10 things you need to know about MENA start-ups
Approximately 40 per cent of start-ups in the MENA region were created by a single investor and almost the same number (39 per cent) by two co-founders. Meanwhile, the top 100 entrepreneurs in the region launched their companies with less than nine years’ experience in the business world.
These and other facts were revealed by a new report released by MAGNiTT, an online engagement platform for start-ups. The study found that each start-up has raised more than $500,000 individually.
Philip Bahoshy, founder of MAGNiTT said: “Entrepreneurship has multiple challenges, including growing a business, raising funds and developing a strong team and culture. The data highlights that founders in the region have often come from corporate backgrounds. This indicates that the experience and knowledge provides them with the tools to tackle and overcome such issues.”
10 fast facts about MENA start-ups from the report
- 40 per cent of start-ups were created by sole founders
- 79 per cent were either one or two founders, which is higher than international average of 69 per cent
- 41 per cent of graduated from MBA programmes, including Harvard, INSEAD and LBS
- 12 per cent of successful founders are female, compared with 15 per cent in the EU and 17 per cent in the US
- 35 per cent of founders came from management consulting or banking backgrounds
- 48 per cent graduated with IT or engineering degrees
- 68 per cent of MENA start-up founders originate from the Middle East, despite many having dual citizenship
- 35 per cent of founders previously had start-up experiences in the region, with Yahoo Maktoob, Dubizzle, Bayt and Zawya alumni making up eight per cent of the top 100 MENA start-up founders
- 50 per cent of start-ups in MENA are based in UAE, but only one per cent of founders are UAE nationals
- 38 per cent of MENA’s 100 start-up founders are from Lebanon and Jordan, but only 16 per cent of start-ups are headquartered there
Governments of the UAE, Qatar and Saudi Arabia have launched start-up incubators since 2015. Each startup incubator is conducted by a group of angel investors, private equity groups and crowdfunding platforms seeking to monetise population of 424m in MENA.
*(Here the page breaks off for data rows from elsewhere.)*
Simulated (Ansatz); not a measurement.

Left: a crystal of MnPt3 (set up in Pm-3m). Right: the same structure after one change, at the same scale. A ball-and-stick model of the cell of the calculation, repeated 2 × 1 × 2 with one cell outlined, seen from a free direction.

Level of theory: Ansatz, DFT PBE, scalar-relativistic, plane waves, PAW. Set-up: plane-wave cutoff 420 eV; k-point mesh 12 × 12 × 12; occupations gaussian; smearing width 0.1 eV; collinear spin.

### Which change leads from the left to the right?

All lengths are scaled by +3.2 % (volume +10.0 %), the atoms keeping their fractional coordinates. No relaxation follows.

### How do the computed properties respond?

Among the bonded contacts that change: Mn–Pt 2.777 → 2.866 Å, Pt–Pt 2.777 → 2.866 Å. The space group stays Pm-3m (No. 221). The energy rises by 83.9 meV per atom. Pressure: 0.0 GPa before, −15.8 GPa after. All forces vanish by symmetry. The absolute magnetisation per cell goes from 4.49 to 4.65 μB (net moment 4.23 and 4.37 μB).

Saudi Arabia’s first angel investor network named Oqal was launched in 2011. It has more than 350 members and $7.5m (SAR28m) invested in 30 companies.
The UAE has StartAD in Abu Dhabi and Dubai Future Accelerators aiming to make creating or investing in a start-up much more common.
Future of Arab Startups
Millennials and people born in the 1980s, as well as managers working in companies are keen to open their own business as they prefer to work independently and achieve a good work-life balance, rather than get tied-up into a routine job. The findings were reported in a new report titled ‘The Future of Arab Startups: Challenges and Opportunities in a Connected World’ by Orient Planet Research, released on the sidelines of Step Conference 2017.
It also highlighted that access to digital technology plays a crucial role in the recent growth and success of start-ups in the Middle East and North Africa, with many of the leading successful start-ups in the region supported by high internet penetration and mobile phone ownership in some Arab countries such as the UAE, Qatar, Lebanon, Egypt and Saudi Arabia.
The massive interest of young entrepreneurs in digital technology as an ideal platform to start up a business is visible in key events in the region, such as the inaugural Tech Startup Movement which was launched at the latest version of Dubai’s GITEX where more than 450 start-ups participated.
The report also found that private investment funding for key start-ups has been consistently growing, having reached $750m from 2013 to 2015 and up to $870m in 2016. Most companies that closed funding deals last year are start-ups that have e-commerce -based or internet-related services, with the UAE having the most number of deals.
Start-ups are also increasingly attracting international investors, including impact investment groups looking to develop cutting-edge enterprises that can be scaled up at the global level. Government funding through SME funds has also become increasingly accessible for start-ups with up to $22.5 billion being provided by huge markets such as Egypt, the report added.
The report further revealed that across MENA, about 116 organisations directly provide support services to start-ups. They comprise venture capital investors, incubators, accelerators, platform providers for business plan competitions, online resources, social venture capital firms, and business networks.